[Toybox] md5sum cleanup

Sun Jun 1 10:00:08 PDT 2014

On 05/15/14 11:50, Ivo van Poorten wrote:
> On Wed, 14 May 2014 21:56:13 -0700 Daniel Verkamp <daniel at drv.nu> wrote:
>> Here's a quick cleanup of md5sum. Executive summary: smaller and
>> faster.
> 
> Nice! It got me excited to see if I could get it faster.

Bigger and faster.

Sorry for the delay evaluating this, but A) it rolls up the previous
patch I already applied so I have to separate it out to evaluate it, B)
#define COMMON isn't going in.

I _really_ dislike having a macro like that repeat bits of code. I see
why you did it, but ew. I'm also confused why the do { XXX } while (0);
wrapper is needed when the only users aren't in if/else blocks? The for
has their own curly brackets (for code that's all on the same line...)

So backing up to a higher level of evaluation: is indeed faster, my
problem is balancing the goals of the project. Toybox should be simple,
correct, fast, and small. More or less in that order. We can sacrifice
one for enough of another, but they're weighted.

What simple _means_ can be hard to work out in a given context, but one
of the things I think of is somebody just learning C, using this code as
an example to figure out how common things are implemented. The md5sum
code I checked in was designed with that in mind: there's as little as
possible of it to read through, and you can see what it's _doing_.
There's a complicated "wheels within wheels" nature to the thing, but
that's the task it's trying to achieve (crypto's always been like that,
going back to the Enigma machines).

When I first saw the tables in RFC 1321 I had no idea what they _meant_
and had to poke at them for a while to tease out meaning. You at least
have a comment about what each row is for, which is good...

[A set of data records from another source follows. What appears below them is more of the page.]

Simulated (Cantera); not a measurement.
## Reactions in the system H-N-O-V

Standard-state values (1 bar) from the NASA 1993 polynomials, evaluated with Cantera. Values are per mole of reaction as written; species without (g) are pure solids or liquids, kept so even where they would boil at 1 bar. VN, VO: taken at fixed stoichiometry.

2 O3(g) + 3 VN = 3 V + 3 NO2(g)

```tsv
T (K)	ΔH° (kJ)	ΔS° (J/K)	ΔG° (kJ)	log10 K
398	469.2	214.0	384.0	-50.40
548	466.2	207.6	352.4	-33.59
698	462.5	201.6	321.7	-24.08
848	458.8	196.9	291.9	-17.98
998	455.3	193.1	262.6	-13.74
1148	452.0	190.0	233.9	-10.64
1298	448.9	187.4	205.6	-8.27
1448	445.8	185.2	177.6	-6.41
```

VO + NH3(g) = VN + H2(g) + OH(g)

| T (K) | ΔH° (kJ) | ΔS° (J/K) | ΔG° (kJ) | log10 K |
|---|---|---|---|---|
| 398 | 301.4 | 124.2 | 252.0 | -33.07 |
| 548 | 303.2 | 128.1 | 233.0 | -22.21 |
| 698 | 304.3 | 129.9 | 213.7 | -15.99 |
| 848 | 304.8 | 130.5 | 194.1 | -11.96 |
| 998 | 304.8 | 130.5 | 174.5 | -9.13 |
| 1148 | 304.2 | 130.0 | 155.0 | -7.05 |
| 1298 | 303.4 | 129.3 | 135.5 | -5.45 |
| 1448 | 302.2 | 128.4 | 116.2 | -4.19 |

That said, simple isn't the only criteria. If it's not correct you can't
use it, and if it's not fast enough it's useless for the big machines
that care about performance (possibly as transactions per second in a
cluster), and it's useless for the small battery powered devices that
"race to quiescence" so they can power down and stop wasting battery.

I see what you're doing here, and now that it's been pointed out how
much slower it is than other implementations I agree speeding it up is
good. (That's why I applied the first patch, even though that table
repeating each stanza 4 times is just painful. But adding math to the
dereference to repeat table sections added enough cycles to the inner
loop to slow it back down to about where it was before...)

> Times in seconds on my machine (IA32 Sempron 1.66MHz):

The sempron is AMD, and it's 64 bit. Saying "IA32" for a sempron is
wrong in two distinct ways.

Intel Architecture 32 bit is Intel's way of saying "No, a _Bud_ lite",
it was a new acronym they came up with in the 90's when Athlons started
kicking their ass to say "mine! mine! mine!" about x86. The hilarious
part is that IA64 is the Itanic instruction set, when Intel was finally
forced more or less at gunpoint to implement x86-64 (they were about to
lose _Dell_ as a customer) they ripped out the iommu to make _sure_ it
was slightly incompatible, and called it "IA-32e" (which is an insane
name for a 64 bit instruction set that already had a name).

The shenanigans were enough to piss off Linux:

http://lkml.iu.edu//hypermail/linux/kernel/0402.2/1847.html

*shrug* Fun little historical footnote...

> cur-hg      8.6
> daniel      6.7
> ivo         4.9
> md5sum      2.8
> openssl     2.7

The "md5sum" there is your host's existing command line version?

I strongly suspect openssl has inline assembly. I'm not doing that here,
I want it to work on all the different types of processors Linux supports.

(I remember busybox had a config knob for various speeds in their
config. Never looked to see what they were doing with it, but I remember
thinking that having a simple version buried under #ifdefs that triple
the size of the code isn't really helping matters...)

> I removed the conditionals out of the inner loop, introduced another
> LUT, made the LUTs align.

One of the reasons I care about speeding it up is I'd vaguely like to
implement rsync at some point, and the _current_ rsync implementation is
using md5sum instead of md4sum. (Presumably just because everybody's
gone "md4sum isn't viable for crypto anymore, therefore you can't use it
for any _other_ purpose, alas alack woe betide etc, etc...")

That's a performance critical use of md5sum, and being 1/3 the speed of
the implementation rsync is currently using would make our performance
_suck_. But...

> bloatcheck:
> 
> -----------------------------------------------------------------------
>  intab                                           0       256        256
>  md5rot                                          0       256        256
>  md5_transform                                 366       365         -1
> -----------------------------------------------------------------------
>                                                                     511
> 
> The tables can be downsized to 64 bytes, but it'll make it a bit
> slower, especially on architectures where non-aligned reads are slower.

Um, example?

> The patch is relative to current hg and includes Daniel's changes.

That's the problem, I evaluated daniel's changes separately and applied
them. (After fiddling with shrinking the table and finding most of the
speed gains went away again.)

Could you get me a patch on top of what's currently there?

Thanks,

Rob